Jonathan Edwards: God’s Sovereignty in the Salvation of Men

Romans 9:18 So then He has mercy on whom He desires, and He hardens whom He desires.

THE apostle, in the beginning of this chapter, expresses his great concern and sorrow of heart for the nation of the Jews, who were rejected of God. This leads him to observe the difference which God made by election between some of the Jews and others, and between the bulk of that people and the christian Gentiles. In speaking of this he enters into a more minute discussion of the sovereignty of God in electing some to eternal life, and rejecting others, than is found in any other part of the Bible; in the course of which he quotes several passages from the Old Testament, confirming and illustrating this doctrine. In the ninth verse he refers us to what God said to Abraham, showing his election of Isaac before Ishmael – ‘For this is the word of promise; At this time will I come, and Sarah shall have a son:’ then to what God had said to Rebecca, showing his election of Jacob before Esau; ‘The elder shall serve the younger:’ in the thirteenth verse, to a passage from Malachi, ‘Jacob have I loved, but Esau have I hated:’ in the fifteenth verse, to what God said to Moses, ‘I will have mercy on whom I will have mercy; and I will have compassion on whom I will have compassion:’ and the verse preceding the text, to what God says to Pharaoh, ‘For the scripture saith unto Pharaoh, Even for this same purpose have I raised thee up, that I might show my power in thee, and that my name might be declared throughout all the earth.’ In what the apostle says in the text, he seems to have respect especially to the two last-cited passages: to what God said to Moses in the fifteenth verse, and to what he said to Pharaoh in the verse immediately preceding. God said to Moses, ‘I will have mercy on whom I will have mercy.’ To this the apostle refers in the former part of the text. And we know how often it is said of Pharaoh, that God hardened his heart. And to this the apostle seems to have respect in the latter part of the text; ‘and whom he will he hardeneth.’ We may observe in the text,

1. God’s different dealing with men. He hath mercy on some, and hardeneth others. When God is here spoken of as hardening some of the children of men, it is not to be understood that God by any positive efficiency hardens any man’s heart. There is no positive act in God, as though he put forth any power to harden the heart. To suppose any such thing would be to make God the immediate author of sin. God is said to harden men in two ways: by withholding the powerful influences of his Spirit, without which their hearts will remain hardened, and grow harder and harder; in this sense he hardens them, as he leaves them to hardness. And again, by ordering those things in his providence which, through the abuse of their corruption, become the occasion of their hardening. Thus God sends his word and ordinances to men which, by their abuse, prove an occasion of their hardening. So the apostle said, that he was unto some ‘a savour of death unto death.’ So God is represented as sending Isaiah on this errand, to make the hearts of the people fat, and to make their ears heavy, and to shut their eyes; lest they should see with their eyes, and hear with their ears, and understand with their heart, and convert, and be healed. Isa. 6:10. Isaiah’s preaching was, in itself, of a contrary tendency, to make them better. But their abuse of it rendered it an occasion of their hardening. As God is here said to harden men, so he is said to put a lying spirit in the mouth of the false prophets. 2 Chron. 18:22. That is, he suffered a lying spirit to enter into them. And thus he is said to have bid Shimei curse David. 2 Sam. 16:10. Not that he properly commanded him; for it is contrary to God’s commands. God expressly forbids cursing the ruler of the people. Exod. 22:28. But he suffered corruption at that time so to work in Shimei, and ordered that occasion of stirring it up, as a manifestation of his displeasure against David.
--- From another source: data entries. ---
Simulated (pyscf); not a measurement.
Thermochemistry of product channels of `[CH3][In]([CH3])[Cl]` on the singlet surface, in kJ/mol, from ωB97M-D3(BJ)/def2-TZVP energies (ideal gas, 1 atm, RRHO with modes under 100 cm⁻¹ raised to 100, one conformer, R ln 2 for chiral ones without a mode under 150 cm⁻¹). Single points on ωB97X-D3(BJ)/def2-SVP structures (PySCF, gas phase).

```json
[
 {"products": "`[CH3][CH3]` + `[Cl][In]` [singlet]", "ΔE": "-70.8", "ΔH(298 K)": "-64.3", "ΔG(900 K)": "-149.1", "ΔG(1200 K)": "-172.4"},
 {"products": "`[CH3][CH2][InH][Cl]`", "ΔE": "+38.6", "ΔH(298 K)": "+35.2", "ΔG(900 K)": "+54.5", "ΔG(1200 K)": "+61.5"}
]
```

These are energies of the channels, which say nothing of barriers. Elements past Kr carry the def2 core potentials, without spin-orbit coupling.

2. The foundation of his different dealing with mankind; viz. his sovereign will and pleasure. ‘He hath mercy on whom he will have mercy, and whom he will he hardeneth.’ This does not imply, merely, that God never shows mercy or denies it against his will, or that he is always willing to do it when he does it. A willing subject or servant, when he obeys his lord’s commands, may never do any thing against his will, nothing but what he can do cheerfully and with delight; and yet he cannot be said to do what he wills in the sense of the text. But the expression implies that it is God’s mere will and sovereign pleasure, which supremely orders this affair. It is the divine will without restraint, or constraint, or obligation.


God exercises his sovereignty in the eternal salvation of men.

He not only is sovereign, and has a sovereign right to dispose and order in that affair; and he not only might proceed in a sovereign way, if he would, and nobody could charge him with exceeding his right; but he actually does so; he exercises the right which he has. In the following discourse, I propose to show,



The sovereignty of God is his absolute, independent right of disposing of all creatures according to his own pleasure. I will consider this definition by the parts of it.

The will of God is called his mere pleasure,

1. In opposition to any constraint. Men may do things voluntarily, and yet there may be a degree of constraint. A man may be said to do a thing voluntarily, that is, he himself does it; and, all things considered, he may choose to do it; yet he may do it out of fear, and the thing in itself considered be irksome to him, and sorely against his inclination. When men do things thus, they cannot be said to do them according to their mere pleasure.

2. In opposition to its being under the will of another. A servant may fulfil his master’s commands, and may do it willingly, and cheerfully, and may delight to do his master’s will; yet when he does so, he does not do it of his own mere pleasure. The saints do the will of God freely. They choose to do it; it is their meat and drink. Yet they do not do it of their mere pleasure and arbitrary will; because their will is under the direction of a superior will.

3. In opposition to any proper obligation. A man may do a thing which he is obliged to do, very freely; but he cannot be said to act from his own mere will and pleasure. He who acts from his own mere pleasure, is at full liberty; but he who is under any proper obligation, is not at liberty, but is bound. Now the sovereignty of God supposes, that he has a right to dispose of all his creatures according to his mere pleasure in the sense explained. And his right is absolute and independent. Men may have a right to dispose of some things according to their pleasure. But their right is not absolute and unlimited. Men may be said to have a right to dispose of their own goods as they please. But their right is not absolute; is has limits and bounds. They have a right to dispose of their own goods as they please, provided they do not do it contrary to the law of the state to which they are subject, or contrary to the law of God. Men’s right to dispose of their things as they will, is not absolute, because it is not independent. They have not an independent right to what they have, but in some things depend on the community to which they belong, for the right they have; and in every thing depend on God. They receive all the right they have to any thing from God. But the sovereignty of God imports that he has an absolute, and unlimited, and independent right of disposing of his creatures as he will. I proposed to inquire, ….

This is an exert out of Jonathan Edward’s Sermon: “God’s Sovereignty in the Salvation of Men”, read more here or buy this great collection for about 2$

The Plan of Salvation by B. B. Warfield, a short summary


The first thing that caught my attention, after Warfield skillfully introduces his reader to “The Differing Conceptions”, in which he briefly explains the meaning of “Naturalistic, Sacredotalistic, Universalistic and Particularistic, was this great sheet, a brilliant summary.

Order of Decrees

Sheet by B. B. Warfield (The Plan of Salvation), added some color, changed the font etc.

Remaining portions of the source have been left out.